Rotating Jupiter

Jupiter 3x barlow ZWO ASI120MC-S colour

13.07.2020

New aspect:
This time I wanted to capture two things at once:
A) The first proper image of Jupiter with its great big red spot and
B) An animation of Jupiter revealing it’s rotational movement.

Image acquisition:
I centered Jupiter with my 28mm stock eyepiece delivered with my scope and then attached the ZWO ASI120MC-S Colour camera to my Skywatcher Newtonian telescope (750mm FL). After reviewing the seeing conditions (OK’ish) and centering the planet again I chose the 3x barlow-lens and magnified the planet with the new effective 2.2m FL.

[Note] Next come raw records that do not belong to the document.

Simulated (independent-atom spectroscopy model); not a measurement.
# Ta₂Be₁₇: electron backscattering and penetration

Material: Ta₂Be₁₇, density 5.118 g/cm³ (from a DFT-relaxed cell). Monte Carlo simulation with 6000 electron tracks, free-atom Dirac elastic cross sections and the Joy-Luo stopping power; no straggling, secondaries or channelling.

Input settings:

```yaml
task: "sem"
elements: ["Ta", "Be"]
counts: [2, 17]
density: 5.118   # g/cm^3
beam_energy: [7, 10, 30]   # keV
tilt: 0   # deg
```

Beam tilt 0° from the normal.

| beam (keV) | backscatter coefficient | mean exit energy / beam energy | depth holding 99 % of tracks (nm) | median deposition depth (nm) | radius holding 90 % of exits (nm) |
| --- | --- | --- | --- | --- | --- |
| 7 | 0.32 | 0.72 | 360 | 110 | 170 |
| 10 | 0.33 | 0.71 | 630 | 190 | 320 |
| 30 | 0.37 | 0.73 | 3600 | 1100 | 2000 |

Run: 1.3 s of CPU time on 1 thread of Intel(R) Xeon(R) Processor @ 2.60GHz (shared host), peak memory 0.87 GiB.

After focusing the best I could I stared taking 32 video files each of 3min length with a frame rate of around 50fps (equals 9000 images each clip) in RGB24 colour space. Longer video files are problematic because Jupiter rotates so fast, that you will see blurring artifacts at the image edges after stacking one clip. Greatest concern was the disk space!! Each video file was about 6GB big! And I took 32 of them! A lot of memory usage – check your disk in beforehand!

Image post processing:
I did a complete rundown of the processing. In short:

  • Image stacking (Autostakkert!3)
  • copying in new folder
  • choosing the best and sharpening with Registax6
  • batch mode with Registax6 on every other stacked image file
  • adding watermarks with IrfanView 64 4.54 to every frame
  • importing everything in GIMP as layers
  • exporting the stack as .gif

Here is the complete rundown:

Conclusion:
Capturing Jupiter was a lot of fun! Be aware of your disk space when taking large numbers of planetary images.
Next time I want to include the moons in the final .gif image. But either way: I really like the movement of the planet – it reveals so much more information and perspective than „just“ one single image. Definitely a lot of fun!